The US Federal Reserve on Wednesday lowered interest rates for the first time this year, flagging slower job gains and risks to employment as policymakers face heightened pressure under President Donald Trump.
The Fed cut the benchmark lending rate by 25 basis points, to a range between 4.0 percent and 4.25 percent, while penciling in two more potential cuts this year.
Fed Chair Jerome Powell stressed that the central bank remains "strongly committed" to maintaining its independence from politics, when asked about the addition of a key advisor to Trump among its ranks this week.

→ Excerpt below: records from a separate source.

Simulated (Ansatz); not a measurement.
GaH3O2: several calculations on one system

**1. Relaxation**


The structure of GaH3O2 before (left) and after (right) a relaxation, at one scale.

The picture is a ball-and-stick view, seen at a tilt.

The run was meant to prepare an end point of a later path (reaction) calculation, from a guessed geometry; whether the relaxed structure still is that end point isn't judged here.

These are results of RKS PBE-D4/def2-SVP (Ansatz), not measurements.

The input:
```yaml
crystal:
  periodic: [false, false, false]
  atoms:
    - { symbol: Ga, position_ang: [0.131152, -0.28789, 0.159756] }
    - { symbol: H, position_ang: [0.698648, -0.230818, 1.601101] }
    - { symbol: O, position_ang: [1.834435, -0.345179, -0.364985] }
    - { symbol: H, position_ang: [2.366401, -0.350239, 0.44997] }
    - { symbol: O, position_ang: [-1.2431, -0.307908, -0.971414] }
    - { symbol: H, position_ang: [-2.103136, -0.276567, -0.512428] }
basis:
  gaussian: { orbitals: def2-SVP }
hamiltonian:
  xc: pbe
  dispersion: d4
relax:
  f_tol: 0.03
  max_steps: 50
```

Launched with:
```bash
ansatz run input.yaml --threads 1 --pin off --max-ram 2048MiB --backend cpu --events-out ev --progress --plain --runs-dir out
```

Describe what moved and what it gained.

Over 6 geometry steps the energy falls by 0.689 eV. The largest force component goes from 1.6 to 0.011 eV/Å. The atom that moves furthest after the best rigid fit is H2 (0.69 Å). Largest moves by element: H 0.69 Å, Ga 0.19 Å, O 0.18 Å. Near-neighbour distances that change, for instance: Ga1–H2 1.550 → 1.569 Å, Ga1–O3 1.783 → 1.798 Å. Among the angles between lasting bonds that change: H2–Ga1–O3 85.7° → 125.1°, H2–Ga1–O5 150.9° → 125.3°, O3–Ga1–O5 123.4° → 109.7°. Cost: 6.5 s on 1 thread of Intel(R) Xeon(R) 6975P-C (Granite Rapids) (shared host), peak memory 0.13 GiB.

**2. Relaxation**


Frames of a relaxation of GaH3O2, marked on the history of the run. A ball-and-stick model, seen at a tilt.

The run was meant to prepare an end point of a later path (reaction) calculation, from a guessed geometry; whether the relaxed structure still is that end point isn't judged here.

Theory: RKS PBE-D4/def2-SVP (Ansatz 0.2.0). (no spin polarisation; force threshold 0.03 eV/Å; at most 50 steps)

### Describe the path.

He added that the Fed was "right to wait and see how tariffs and inflation and the labor market evolved" before lowering rates for the first time in nine months.
Only new Fed Governor Stephen Miran -- who has been serving in the Trump administration — voted against the decision. He favored a larger rate reduction of 50 basis points.
The other 11 voting members of the rate-setting Federal Open Market Committee (FOMC) supported the quarter-point cut.
This was the first rate meeting involving Miran, who had been chairing the White House Council of Economic Advisers. He was sworn in just before the two-day gathering started on Tuesday, after a swift Senate confirmation on Monday night.
The Fed faces competing pressures in adjusting rates, with Trump's sweeping tariffs fueling inflation risks while the job market weakens.
The Fed typically holds rates at higher levels to rein in inflation, but could slash rates to support the labor market too.
On Wednesday, the Fed lifted its 2025 growth forecast to 1.6 percent from June's 1.4 percent projection, while making no change to unemployment and inflation forecasts.
Trump has intensified pressure on the Fed this year, calling repeatedly for major rate cuts and criticizing Powell.